It’s been a while since we’ve had “Uncle Michael’s Storytime” in these pages. So grab a cup of hot cocoa and some warm socks and gather around in a semicircle. Is everybody settled? Good. Does anyone need to go potty? Splendid. Now let’s begin the story.
“Once upon a time in a faraway land, there was a handsome prince who lived by himself in a magnificent castle at 509 Live Oak Drive. He wasn’t entirely alone, since underneath the castle there lived a family of moles, who loved nothing more than creating unsightly tunnels on his nice green lawn. But the prince wasn’t angry. He was on peaceful terms with the moles. In fact, they had co-signed for his castle.”
But this is not a story about the moles. In fact, don’t raise your hands to ask questions about them. Let’s keep our focus on the prince and his striking red moustache.

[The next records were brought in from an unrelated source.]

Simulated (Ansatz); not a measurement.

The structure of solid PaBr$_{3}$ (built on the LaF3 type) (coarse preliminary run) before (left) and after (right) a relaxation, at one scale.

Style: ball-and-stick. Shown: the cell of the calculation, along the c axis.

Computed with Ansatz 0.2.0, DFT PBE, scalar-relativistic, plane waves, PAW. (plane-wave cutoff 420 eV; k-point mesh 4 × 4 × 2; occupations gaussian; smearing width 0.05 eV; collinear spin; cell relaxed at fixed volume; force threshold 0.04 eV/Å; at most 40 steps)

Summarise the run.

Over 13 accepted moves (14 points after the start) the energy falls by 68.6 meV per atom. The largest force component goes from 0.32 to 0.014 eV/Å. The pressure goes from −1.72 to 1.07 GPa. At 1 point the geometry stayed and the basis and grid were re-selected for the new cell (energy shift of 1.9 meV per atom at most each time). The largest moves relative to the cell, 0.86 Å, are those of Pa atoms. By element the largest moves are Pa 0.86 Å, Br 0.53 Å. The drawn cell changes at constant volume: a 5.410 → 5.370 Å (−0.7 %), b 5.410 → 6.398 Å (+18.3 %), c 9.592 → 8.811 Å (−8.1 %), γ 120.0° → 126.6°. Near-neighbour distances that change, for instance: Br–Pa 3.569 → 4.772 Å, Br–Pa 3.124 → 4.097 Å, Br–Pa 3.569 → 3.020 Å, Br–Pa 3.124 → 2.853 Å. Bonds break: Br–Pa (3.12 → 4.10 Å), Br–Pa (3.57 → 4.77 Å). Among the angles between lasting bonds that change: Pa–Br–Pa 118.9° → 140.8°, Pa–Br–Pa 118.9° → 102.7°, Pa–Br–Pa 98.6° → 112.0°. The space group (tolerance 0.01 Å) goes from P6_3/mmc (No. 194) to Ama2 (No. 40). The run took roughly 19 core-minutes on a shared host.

“The prince was a man of very regular habits, and, like many men who live in castles, he kept to the old ways. These ways made him happy. He read newspapers. He wrote letters and mailed them with stamps. He bought books with pages and drove to the video store to rent movies that he viewed on a 16-inch TV screen. He ate the same lunch almost every day. He collected vintage toys that reminded him of his childhood.
“The Prince liked network television and once spent seven years, week after week, watching a crime drama one episode at a time. He used his landline to call his mother every Saturday, but he also loved having conversations with people who were in the same room with him. He was a teacher of some renown, and he recorded his students’ grades in pencil in a spiral-bound notebook, which the other teachers regarded with great curiosity.
“The much-beloved prince had many friends. He ate tortilla chips with them once a week and was very happy. But then, the world around him began to change. People started acting oddly. They stopped reading newspapers and sending letters. They dropped their landlines and stopped talking out loud to each other. They watched seven whole seasons of a TV drama in one weekend and read books that had no pages to turn.
“And strangest of all, they bought shiny new devices called smart phones, around which they began to reconstruct their lives. They sent silent messages to each other and felt empowered. Then they grew bold and quit using commas and periods. As they did all this, they took endless pictures of themselves and insisted that the prince look at them.
“The prince was bewildered. He tried to talk to his friends. He walked up to them and said “Hi” as he always did. But now they said, “We cannot talk to you like this. You must get a smart phone and send us messages with poor spelling. Then we will talk to you.” The prince grew lonely. He liked his life and did not want to change. He thought punctuation made things better. And he worried about his friends. He would wave to them, but they would not look up. Even when they walked into the sides of buildings.
“Soon the prince was all alone. The booksellers and video stores closed down. The letters stopped coming. He tried sending emails, but that was out of style, too. His friends called him a Luddite, which they misspelled. Even his students began to shun him, demanding to know why their grades were not on something called Canvas. They did not trust the spiral-bound notebook. They started throwing water bottles and sleeping in class.
“OK,” shouted the prince. “I give in! I will learn the new way of doing things. I will get a smart phone. I will try to rub my finger across a screen and seek happiness and fulfillment in that gesture. I will adopt a less literate writing style. I will watch one TV show for 36 hours and will take more pictures of my own head. Then I will not be alone anymore,” said the prince, “for I will win back all of my friends.”
“So he went out and bought a Samsung Galaxy Note 7. But when he turned it on, the phone burst into flames, setting fire to his beautiful castle on Live Oak Drive. His precious books went up in smoke. The old plastic toys melted. The spiral-bound notebook curled and turned to ashes. Everything he loved was now burning.
“I was right after all,” the prince cried, as the flames scalded his turkey sandwich and scorched his noble moustache, “and now I must write to the Consumer Product Safety Commission to warn them.” But alas, as he searched his desk for a stamp, the roof of the castle came crashing down, and the handsome prince was no more.